By Lucian Constantin
Jan. 6, 2017
"It would be hard to change this behaviour and there would be no benefit of doing so," Wilkes said.
Furthermore, some screen shots posted by the hacker on Twitter suggest the attack forced the FBI website to expose portions of its source code. While this type of attack is common against PHP applications, it's not possible against Python websites that don't use the cgi-bin model of execution.
Another screen shot posted by the hacker shows information from an email that was supposedly extracted from the FBI server's mail logs.
"This appears to be his own server's logs, as although he has modified the name of the server in the log to be an FBI one, he has neglected to change the timezone reported in the emails from Indian Standard Time to Eastern Standard Time," Wilkes said.
On top of all that, CyberZeist has been suspected of faking hacks and data leaks before.
The goal of faking the compromise of FBI.gov, a high-profile website that's known to use Plone, could be to try and trick other hackers into paying for an exploit that doesn't exist. According to Wilkes the so-called Plone zero-day exploit is up for sale on the Tor network for 8 bitcoins -- around US$9,000.
"There is no reason to believe that his claims are genuine and we would warn all website administrators to be wary of social media users claiming to have bugs for sale," he said.

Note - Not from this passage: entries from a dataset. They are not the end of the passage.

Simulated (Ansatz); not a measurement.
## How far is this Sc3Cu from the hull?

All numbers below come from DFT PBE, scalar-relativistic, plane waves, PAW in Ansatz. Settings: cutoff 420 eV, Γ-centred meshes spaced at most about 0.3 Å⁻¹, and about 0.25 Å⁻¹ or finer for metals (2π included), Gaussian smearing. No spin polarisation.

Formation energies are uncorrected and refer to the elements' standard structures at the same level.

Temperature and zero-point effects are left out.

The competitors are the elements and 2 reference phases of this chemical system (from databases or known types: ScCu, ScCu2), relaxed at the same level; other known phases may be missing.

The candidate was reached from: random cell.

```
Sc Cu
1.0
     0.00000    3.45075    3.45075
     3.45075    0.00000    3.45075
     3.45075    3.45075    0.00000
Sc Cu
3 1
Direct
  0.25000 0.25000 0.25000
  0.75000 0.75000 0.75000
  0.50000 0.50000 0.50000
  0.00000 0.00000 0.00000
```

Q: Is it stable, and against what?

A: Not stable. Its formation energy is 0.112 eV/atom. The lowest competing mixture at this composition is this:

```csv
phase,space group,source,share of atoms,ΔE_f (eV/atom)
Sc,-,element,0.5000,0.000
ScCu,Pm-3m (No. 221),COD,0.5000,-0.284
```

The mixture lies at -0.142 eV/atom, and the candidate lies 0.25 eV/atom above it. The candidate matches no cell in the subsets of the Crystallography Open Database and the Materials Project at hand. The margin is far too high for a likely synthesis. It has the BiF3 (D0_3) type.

Before rumors of this vulnerability appeared, Plone had already announced an upcoming security patch scheduled to be released on Jan. 17. That fix has nothing to do with the alleged zero-day exploit and is meant to fix a "minor, low severity" security issue that does not allow for remote code execution or file inclusion, Wilkes said.
"There is no evidence that there was a targeted attack or compromise against FBI.gov," the FBI said in an emailed statement.